Landscape Research Showcase
Date and time
Location
University of Greenwich
The Tessa Blackstone Theatre
10 Stockwell Street
London
SE10 9BD
United Kingdom
Description
Join us on 17 May to learn about exciting, current research and practice exploring aspects of landscape injustice.
This is the second of our Landscape Research 'showcase' events, featuring the projects of current and past grantees of the LRG Research Fund. We are delighted to host this event in partnership with the Department of Architecture and Landscape at the University of Greenwich.
And, afterwards, there will be a chance to network over a glass or two of something nice!
Presenters include:
John Angus, of contemporary art organisation StoreyG2 in Lancaster, received funding from LRG and the Arts Council of England in 2017 towards Landed (Cadastral Maps), a pilot for a project to produce artists’ cadastral maps (maps of landownership) showing current and historical landownership of a rural area of north Lancashire. The overall aim is to raise awareness and discussion of land ownership and its effects on people’s lives.
Ian Mell, based at the University of Manchester, is working on a project in Northern Ireland entitled Beyond the peace lines: exploring the impacts of landscape boundaries on social inclusion in Belfast. Among the aims of this multi-partner project is the examination of whether the historical physical boundaries associated with sectarian segregation in Belfast remain influential in how people engage with and value the city’s landscape.

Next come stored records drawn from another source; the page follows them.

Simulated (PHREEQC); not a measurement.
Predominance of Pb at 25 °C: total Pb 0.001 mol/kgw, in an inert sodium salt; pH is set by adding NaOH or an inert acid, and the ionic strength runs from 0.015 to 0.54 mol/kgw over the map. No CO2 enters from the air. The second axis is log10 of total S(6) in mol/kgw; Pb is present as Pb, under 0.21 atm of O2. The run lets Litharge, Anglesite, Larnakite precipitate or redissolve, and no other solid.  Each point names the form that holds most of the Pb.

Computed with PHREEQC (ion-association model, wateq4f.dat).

Maria Pafi, based at Queen’s University Belfast, presents on her project Coastal landscapes and inclusive planning, which explores the production and consumption of coastal landscapes, with specific reference to the conflicting demands of ‘blue growth’ vs ‘wild scenery’ tourism on the West Coast of Ireland.
We are very excited to be joined also by Loretta Bosence, recent alumnus of the Department of Architecture and Landscape at Greenwich who has just set up a 'design and making practice' focusing on socially-engaged placemaking. Loretta won a prestigious LI Award last year for her Student Dissertation, Local code planning for the vernacular. This advocated the development of a Design Code for vernacular placemaking “to enable non-designer citizens to ‘own’, influence and physically change the places” in which they live.